As far as I understand the original patchset, watch_mount was designed
to monitor mountpoint operations (mount, umount,.. ) in a sub-tree,
while watch_sb monitors filesystem operations and errors.  I'm not
working with watch_mount, my current interest is in having a
notifications mechanism for filesystem errors, which seemed to fit
nicely with the watch_sb patchset for watch_queue.

> The path based user API is really asking to watch a mount, not a
> superblock. We don't otherwise expose superblocks to userspace at
> all, so this seems like the API is somewhat exposing internal kernel
> implementation behind mounts. However, there -is- a watch_mount()
> syscall floating around somewhere, so it makes me wonder exactly why
> we need a second syscall and interface protocol to expose
> essentially the same path-based watch information to userspace.

I think these are indeed different syscalls, but maybe a bit misnamed.

If not by path, how could we uniquely identify an entire filesystem?
Maybe pointing to a block device that has a valid filesystem and in the
case of fs spawning through multiple devices, consider all of them?  But
that would not work for some misc filesystems, like tmpfs.

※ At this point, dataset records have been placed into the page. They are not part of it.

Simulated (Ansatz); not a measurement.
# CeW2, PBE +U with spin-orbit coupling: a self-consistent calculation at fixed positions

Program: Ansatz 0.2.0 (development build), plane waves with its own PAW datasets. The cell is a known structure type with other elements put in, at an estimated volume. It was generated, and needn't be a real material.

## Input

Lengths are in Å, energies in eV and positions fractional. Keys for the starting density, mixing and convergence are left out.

> Without having that syscall the same patchset, or a reference to
> that patchset (and man page documenting the interface), I have no
> idea what it does or why it is different or why it can't be used for
> these error notifications....

As a short summary, My goal is an error reporting mechanism for ext4
(preferably that can also be used by other filesystems) that allows a
userspace application to monitor errors on the filesystem without losing
information and without having to parse a convoluted dmesg.  The
watch_queue API seem to expose exactly the infrastructure for this kind
of thing.  As I said, I'm gonna send a proposal with more details
because, I'd really like to have something that can be used by several
filesystems.

-- 
Gabriel Krisman Bertazi